Ella Creamer 

Royal Society of Literature names 29 new fellows including Elizabeth Day, Afua Hirsch and Mick Herron

The cohort was announced in addition to 13 honorary fellows including National Black Arts Alliance director SuAndi, amid criticism of the RSL earlier this year
  
  

Mick Herron, Afua Hirsch and Elizabeth Day.
Mick Herron, Afua Hirsch and Elizabeth Day. Composite: David Levene, Suki Dhanda and Jenny Smith

Elizabeth Day, Afua Hirsch and Mick Herron are among those named as Royal Society of Literature (RSL) fellows for 2024.

The new cohort of 29 writers, announced at a ceremony held at the Garden Museum, London, also includes Jacqueline Crooks, Guy Gunaratne and Victoria Hislop.

The new fellows signed their name in the RSL roll book using the pens of historically prominent writers including Charles Dickens, George Eliot, Andrea Levy and Jean Rhys.

The society’s president, Bernardine Evaristo, used her address to talk about the importance of reading. “This year I’m inspired to talk about readers for whom most authors, one assumes, are writing – and the importance of nurturing and engaging with them in the literature ecosystem,” she said. “Without readers, writing would be an unpaid hobby. They are our supporters, interpreters, the customers without whom there would, in fact, be no publishing industry.”

Thirteen new honorary fellows – individuals who have made a significant contribution to the advancement of literature in the UK, or who have “rendered special service” to the RSL – were also announced. These include Sarah Ardizzone, a translator; Sanchita Basu De Sarkar, owner of the Children’s Bookshop in Muswell Hill; and SuAndi, a writer, poet and freelance cultural director of National Black Arts Alliance. SuAndi also won the Benson medal, which recognises services to literature across a whole career.

The announcement of the new cohort comes months after the RSL referred itself to the Charity Commission after facing allegations of censorship, as well as criticism over changes to the way fellows are elected and its response to the stabbing of Salman Rushdie in 2022. On Wednesday, the Times reported that more than 20 fellows planned to boycott this year’s ceremony.

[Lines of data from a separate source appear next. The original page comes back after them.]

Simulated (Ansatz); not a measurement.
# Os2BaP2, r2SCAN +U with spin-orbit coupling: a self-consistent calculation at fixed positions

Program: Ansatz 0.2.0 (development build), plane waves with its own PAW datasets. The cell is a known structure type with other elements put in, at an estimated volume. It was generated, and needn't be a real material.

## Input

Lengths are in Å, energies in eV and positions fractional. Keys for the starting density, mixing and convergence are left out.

In February, Maggie Fergusson, the former editor of the RSL’s annual magazine, Review, told the Times that publication was postponed over an article that was critical of Israel. The RSL said that it published the Review “in full” in late March.

The RSL was also criticised for its response to Rushdie’s stabbing. Novelist Ian McEwan told the Guardian: “The failure of the RSL leadership to give unequivocal support to Salman Rushdie following the brutal attempt on his life was to inhabit a remote moral universe that most of us do not share.” In February, the charity tweeted: “The RSL supports you @SalmanRushdie following the horrific attack on your life in 2022 – you had our support then as you do now.”

The society has also been criticised for expanding its fellowship too quickly. In 2018, the RSL appointed 40 new fellows under the age of 40, and in 2022 and 2023, it elected 60 fellows through RSL Open, an initative aimed at recognising writers from backgrounds underrepresented in UK literary culture. This year, it plans to launch a new election process, which will allow members of the public to recommend writers for fellowship. Recommendations will be whittled down by election panels and voted on by the panel, the council, the vice-presidents, the president and the presidents emeriti.